Following up on Psalm 23, Part l, I want to share with you an incident that happened to me with the usage of “the Lord willing”.
First. Let me give you the verses this pertains to. James 4:14,15,16. “Yet you do not know what your life will be like tomorrow. You are just a vapor that appears for a little while and then vanishes away. 15) Instead, you ought to say, if the Lord wills, we will live and also do this or that. 16) But as it is, you boast in your arrogance, all such boasting is evil. 17) Therefore, to one who knows the right thing to do and does not do it, to him it is sin.”
Not long ago a resident on campus was talking with me and as the conversation was brought to a close, I said, “Tomorrow will be fine, the Lord willing.” She gave me a quick look and said, “Oh! Don’t say that, it is too final”. Yeah. I knew that. And I meant it. But her Christianity showed up with flashing lights as to how little she knew/lived by/determined for her own life.
Back to Psalm 23. We are as a vapor. We are here today, gone tomorrow. Only God has the time/date on His calendar. Buttttt… we do know there is AN APPOINTED TIME FOR OUR DEATH.

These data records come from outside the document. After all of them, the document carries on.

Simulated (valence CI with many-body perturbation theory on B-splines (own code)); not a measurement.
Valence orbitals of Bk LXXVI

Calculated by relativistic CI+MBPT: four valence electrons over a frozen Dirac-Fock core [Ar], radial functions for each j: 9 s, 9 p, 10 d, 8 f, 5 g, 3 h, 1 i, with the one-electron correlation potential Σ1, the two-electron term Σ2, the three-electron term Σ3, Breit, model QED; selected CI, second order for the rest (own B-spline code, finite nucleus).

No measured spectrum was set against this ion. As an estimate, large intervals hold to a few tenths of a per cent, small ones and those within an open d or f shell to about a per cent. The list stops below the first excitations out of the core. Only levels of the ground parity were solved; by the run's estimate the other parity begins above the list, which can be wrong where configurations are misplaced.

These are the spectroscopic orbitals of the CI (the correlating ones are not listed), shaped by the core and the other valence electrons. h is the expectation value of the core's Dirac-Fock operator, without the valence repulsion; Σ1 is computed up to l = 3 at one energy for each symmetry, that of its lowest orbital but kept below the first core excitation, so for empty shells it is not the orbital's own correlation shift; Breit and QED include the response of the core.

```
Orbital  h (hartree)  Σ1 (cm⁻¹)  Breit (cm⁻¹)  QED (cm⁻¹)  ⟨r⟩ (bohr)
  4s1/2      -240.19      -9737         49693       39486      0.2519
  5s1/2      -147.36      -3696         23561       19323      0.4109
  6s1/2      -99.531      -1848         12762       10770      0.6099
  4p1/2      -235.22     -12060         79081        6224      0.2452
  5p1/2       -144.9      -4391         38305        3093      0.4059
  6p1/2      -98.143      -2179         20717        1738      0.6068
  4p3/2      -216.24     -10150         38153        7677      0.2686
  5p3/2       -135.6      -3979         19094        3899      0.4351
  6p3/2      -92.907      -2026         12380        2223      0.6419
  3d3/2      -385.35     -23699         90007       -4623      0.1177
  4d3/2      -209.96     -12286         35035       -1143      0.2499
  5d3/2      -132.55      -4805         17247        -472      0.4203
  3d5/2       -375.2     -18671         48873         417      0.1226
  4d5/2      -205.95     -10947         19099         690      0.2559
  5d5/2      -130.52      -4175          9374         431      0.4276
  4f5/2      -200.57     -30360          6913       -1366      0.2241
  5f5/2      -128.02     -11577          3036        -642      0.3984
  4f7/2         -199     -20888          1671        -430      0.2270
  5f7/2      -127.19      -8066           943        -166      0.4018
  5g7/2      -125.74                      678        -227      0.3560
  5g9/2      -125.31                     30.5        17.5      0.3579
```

Then we look at death straight in the eye. No one knows for sure what or how the mechanics work, except we know we have no control over it. It will make its visit on us.
“Yea, though I walk through the valley of the shadow of death I will FEAR no evil.” Jesus went to the Cross so we would not have to experience death as He was for us. We do not need to “fear” death as a Christian. It is the door by which we enter eternity. We will experience only the SHADOW of death. Death is only a SHADOW now because our Lord Jesus became DEATH in our place. He gives us hope and has taken the gloom out of the grave.
“…I will FEAR no evil, for Thou art with me.” David is talking about our Great Shepherd.
In 1 Cor. 3:21-23, Paul speaks in an interesting way to that church.
“Therefore let no man glory in men. For all things are yours; 22) Whether Paul, or Apollos, or Cephas, or the world, or life, or death, or things present, or things to come; all are yours; 23) And ye are Christ’s and Christ is God’s.”
The Corinthians had been squabbling about which leader they liked. Paul responds to them with the above. He says ALL ARE YOURS. Not just Paul or Apollos, etc., but life, death, things present and etc. In other words, death belongs to us. It is ours. It is a servant that helps us.
Psalm 116:15 reads: “Precious in the sight of the Lord is the death of His saints.”
Phil. 1:21 reads: “For me to live is Christ, and to DIE is gain.”
How in the world is dying a gain for you and me? Well. Dr. Rogers gives us this explanation and I like it very much.
“PHYSICALLY it is gain. Your body will be made like the Lord Jesus.
INTELLECTUALLY it is gain. For you will know as you are known.
EMOTIONALLY it is gain. Because you’ll be able to praise Him with your whole heart.
SOCIALLY it is gain. Because you’ll be with the saints of all of the ages.
SPIRITUALLY it is gain. Because temptation and sin will be behind you, and you’ll be one with the Lord, face to face.”
Only DEATH brings us into this kind of relationship and DEATH ALONE.
Death is our transportation for making arrival at a place like the above.
It is at this point in Psalm 23, verse 4, that the Psalm takes a turn. “FOR THOU ART WITH ME.”